Mizzi is currently appearing before the committee after having refused to do so four times before, though it can’t be said that much has so far been gleaned from the sitting about the Electrogas contract under investigation.  

Appearing before the committee with his two lawyers by his side, Mizzi said that according to the committee’s guidelines, he had the right to give an oral presentation before answering the committee’s questions.

What followed was a surreal hour during which Mizzi recounted the Labour government’s achievements in the energy sector with several hysterical tirades aimed at Nationalist MPs on the committee in between.   

The former minister set the tone for the meeting at the start, telling the committee that his “cordiality and tone” would reflect the manner in which he was addressed by the PN’s MPs. 

Mizzi highlighted concerns prior to 2013 about the country’s high electricity tariffs and the impact this was having on families and business, but proceedings quickly degenerated into a shouting match. 

At one point, Mizzi was discussing the changes undertaken in the energy sector using the word ‘we’. 

“Who is we?” asked Fenech Adami. “The government, the Labour government,” Mizzi replied, to which Fenech Adami asked whether this included Keith Schembri. 

What followed for a tit-for-tat between PN MPs on the committee and Mizzi and his lawyers, who insisted that according to the committee’s guidelines, he had the right to first make his statement and then reply to questions after that.   

Tempers started to flare, with Mizzi accusing the PN MPs of trying to provoke him. “When I see you before me I think, what have you ever done for the Maltese people? One, two, three together, what have you done?”

He further accused PAC chairman Beppe Fenech Adami of having a sense of entitlement, simply because his father was a former Prime Minister, referring to the PN as “your royal highness” throughout the proceedings.  

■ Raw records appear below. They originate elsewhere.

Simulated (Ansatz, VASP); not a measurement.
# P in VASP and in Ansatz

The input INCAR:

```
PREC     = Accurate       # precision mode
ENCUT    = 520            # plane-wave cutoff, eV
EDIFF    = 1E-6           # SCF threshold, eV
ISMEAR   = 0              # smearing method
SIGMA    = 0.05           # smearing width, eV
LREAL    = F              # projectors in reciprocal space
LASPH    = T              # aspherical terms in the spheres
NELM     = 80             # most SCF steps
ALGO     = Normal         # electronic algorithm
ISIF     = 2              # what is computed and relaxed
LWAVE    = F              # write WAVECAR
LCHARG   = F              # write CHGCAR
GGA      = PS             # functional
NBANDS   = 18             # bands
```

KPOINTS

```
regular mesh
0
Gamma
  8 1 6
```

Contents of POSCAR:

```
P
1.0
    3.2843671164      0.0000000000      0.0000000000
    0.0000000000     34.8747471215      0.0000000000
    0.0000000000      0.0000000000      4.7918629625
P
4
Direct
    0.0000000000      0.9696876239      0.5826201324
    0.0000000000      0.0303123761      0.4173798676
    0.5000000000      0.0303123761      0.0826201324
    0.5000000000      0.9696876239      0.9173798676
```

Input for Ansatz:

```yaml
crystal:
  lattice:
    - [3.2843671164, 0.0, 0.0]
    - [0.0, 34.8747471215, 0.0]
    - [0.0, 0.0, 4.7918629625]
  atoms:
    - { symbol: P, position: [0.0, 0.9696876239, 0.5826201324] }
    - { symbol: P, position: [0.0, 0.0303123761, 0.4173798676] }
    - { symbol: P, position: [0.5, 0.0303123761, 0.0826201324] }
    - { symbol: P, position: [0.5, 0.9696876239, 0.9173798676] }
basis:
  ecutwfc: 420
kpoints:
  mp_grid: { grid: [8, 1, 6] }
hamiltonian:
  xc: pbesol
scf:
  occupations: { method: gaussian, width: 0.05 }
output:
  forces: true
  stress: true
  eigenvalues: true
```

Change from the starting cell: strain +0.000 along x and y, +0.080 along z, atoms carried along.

About an hour-and-a-half into the sitting, Karol Aquilina referred to a 2019 ruling in which the Speaker said that a statement at the beginning of a sitting should not be longer than 5-10 minutes. 

The ruling was delivered when PN MP Jason Azzopardi appeared before the committee and asked to give a statement at the start of his grilling.

Mizzi insisted that this didn’t apply to “oral presentations”, accusing PN MPs of trying to censor him. 

While the auditor general’s investigation into the deal had raised some administrative issues, he said they were nothing with the issue flagged with the BWSC power station built by the PN. 

He quoted excerpts from the NAO’s report which, while raising concerns about some aspects of the project found that it was generally needed and implemented well, including the manner in which a request for proposals was issued and the timely manner in which the project was delivered. 

The project, he said, had also been evaluated by the European Commission, which had not flagged any issues, adding that big banks would never have agreed to finance the project had things not been done properly.

While entertaining at times, it is safe to say that the two-hour sitting has left the country is none the wiser about the manner in which the contract was awarded to Electrogas. 

Mizzi’s deposition was suspended after two hours since MPs needed to be in the chamber for the start of parliamentary questions. He informed the committee that he was not done with his speech, and still had to go through the NAO’s report “chapter by chapter”.

He will now be informed about the date of the next sitting.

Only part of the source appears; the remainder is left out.